Everything is getting costly these days. Housing, grocery, mobile, the Internet; all seem to be more expensive than before. On the bright side, several money-making avenues have opened up, allowing people to earn extra. It’s better to earn extra than to spend like a miser and cut expenses on grocery, broadband, and mobile phones.
But diversifying the income stream is not as easy as it sounds, especially for those who are stuck in a day job. The job is their number one priority, and they fear the new source of income would be incompatible with the existing one.
They can give stock market trading a shot. There’s no upfront investment, no legal paperwork. All they need to do is open a trading account and find a broker.
But is that really all? Don’t they need tips to beat the stock market? They sure do. Here are are some important tips for stock market beginners:
Legit online brokers
There are several benefits of choosing an online broker. The benefits range from easy and hassle-free communication to quick account setup. But alongside the benefits, there are disadvantages that every newcomer in trading should be aware of. The biggest problem with the online brokerage is the lack of authentic brokerage firms.
The online brokerage space is filled with scam artists. It’s easy to fool people on the Internet. Having an only a website, no contact details or physical address is a red flag. If a company only has a website and no address details, don’t sign up.
Here are a couple other things to look for:
- Are they licensed? If they are not, don’t sign up.
- Do they offer a demo account? If they do, tally their trading charts with that of actual instruments. This is to rule out they are not putting a phony chart on display.
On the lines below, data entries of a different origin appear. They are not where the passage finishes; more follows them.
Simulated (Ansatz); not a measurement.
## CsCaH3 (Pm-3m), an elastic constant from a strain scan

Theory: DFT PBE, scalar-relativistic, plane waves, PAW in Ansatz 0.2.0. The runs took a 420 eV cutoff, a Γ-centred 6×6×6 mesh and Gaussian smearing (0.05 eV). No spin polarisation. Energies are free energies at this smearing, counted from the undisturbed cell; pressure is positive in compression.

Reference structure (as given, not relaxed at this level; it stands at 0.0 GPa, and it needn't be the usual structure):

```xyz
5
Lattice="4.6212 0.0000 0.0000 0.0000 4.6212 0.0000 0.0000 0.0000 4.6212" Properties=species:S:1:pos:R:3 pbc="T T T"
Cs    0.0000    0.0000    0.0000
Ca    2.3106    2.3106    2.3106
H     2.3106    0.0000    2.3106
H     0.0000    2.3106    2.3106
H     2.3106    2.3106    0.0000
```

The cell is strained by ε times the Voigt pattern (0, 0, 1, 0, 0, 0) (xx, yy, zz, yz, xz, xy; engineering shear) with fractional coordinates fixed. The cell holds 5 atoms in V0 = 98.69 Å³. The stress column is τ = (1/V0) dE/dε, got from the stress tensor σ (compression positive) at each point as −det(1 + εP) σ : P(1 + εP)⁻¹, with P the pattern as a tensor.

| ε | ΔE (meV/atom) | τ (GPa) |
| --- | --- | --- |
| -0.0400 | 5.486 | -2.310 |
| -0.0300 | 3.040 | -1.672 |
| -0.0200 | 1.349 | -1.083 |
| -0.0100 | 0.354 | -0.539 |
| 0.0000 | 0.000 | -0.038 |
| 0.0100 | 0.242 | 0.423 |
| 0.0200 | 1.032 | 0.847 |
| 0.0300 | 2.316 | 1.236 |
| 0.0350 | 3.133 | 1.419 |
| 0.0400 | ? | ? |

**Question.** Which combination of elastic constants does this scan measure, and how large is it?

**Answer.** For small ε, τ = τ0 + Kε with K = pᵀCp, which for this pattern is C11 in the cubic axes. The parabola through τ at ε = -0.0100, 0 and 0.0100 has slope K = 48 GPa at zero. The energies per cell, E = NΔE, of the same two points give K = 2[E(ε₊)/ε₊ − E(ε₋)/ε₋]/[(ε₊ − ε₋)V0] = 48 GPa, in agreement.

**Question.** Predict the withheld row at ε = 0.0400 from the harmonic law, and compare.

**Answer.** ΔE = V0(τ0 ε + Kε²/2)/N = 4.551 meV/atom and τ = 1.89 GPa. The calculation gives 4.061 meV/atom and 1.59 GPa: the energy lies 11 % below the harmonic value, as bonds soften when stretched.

- If they are offering an unbelievably high leverage, chances are they are scam artists.
Fake brokerage firms have fooled a lot of people in the past. People lost their deposit and decided not to invest again. Hence, do watch out for them.
Don’t expect overnight success
The stock market is often wrongly portrayed in the media. In the 2011 movie Limitless, Eddie Morra, the character played by Bradley Cooper makes millions in only a few weeks, owing to the newly active neurons in his brain. The depiction of a stock market in the movie was wrong. Yes, it’s possible to hit a jackpot in the market, but not every day.
If you are new to trading, have realistic expectations from it. Don’t hope to make millions in the only couple of months. Understand the market, understand how trading works and most importantly, make it a point not to lose money.
That’s the most interesting aspect of trading. Those who dream to make tons of money, end up losing tons of money. On the other hand, those who take calculated risks and reduce the odds of losing, laugh their way to the bank. It’s actually simple. Winning is opposite to losing. Understand why you are losing money and win over those factors. Then you’ll start making a profit.
Choose trading type
Talk to your broker. Take his input and then decide which trading type is good for you. Brokers advise beginners to invest long-term. In other words, invest now and wait for at least 6 months to 1 year before squaring it off. This advice is useful if you don’t have any rush. But if you want to know how short-term trading works, don’t take it.
Day or margin trading is best for you if you are interested in short-term. However, keep in mind that day trading is extremely risky. According to state figures, 80% of day traders fail. Among those who succeed, 80% fail shortly after some quick glimpses of success.
Margin trading is comparatively safer than day trading. But it is not without its flipsides. The biggest problem in margin trading is the loss of fund. If a stock keeps falling and traders keep investing in it, soon they run out of margin.
Take your time and talk to people who are in the know. Take their advice and add your own thoughts to it. This way, you’d be able to make better decisions for yourself.
Too many strategies
Just as too many cooks spoil the broth, too many strategies, often contradicting each other, can sabotage your trading plan. It’s better to stick to one or two strategies. This way, you can test those strategies and frame a solid plan.
For example, if your strategy allows you to backtest, it’s for making steady but low profit over the time. Don’t club it with another strategy aimed at making a windfall return, but only once in a while. Rookies take time to understand these tips, but once they get a grasp, they keep advancing at a surreal pace.
The four tips given here are copybook types. That’s because we assumed at the start of the article the readers will be beginners in trading. These tips will help you set foot. The real trading lessons – the ones that are customized – can be learned through actual trading.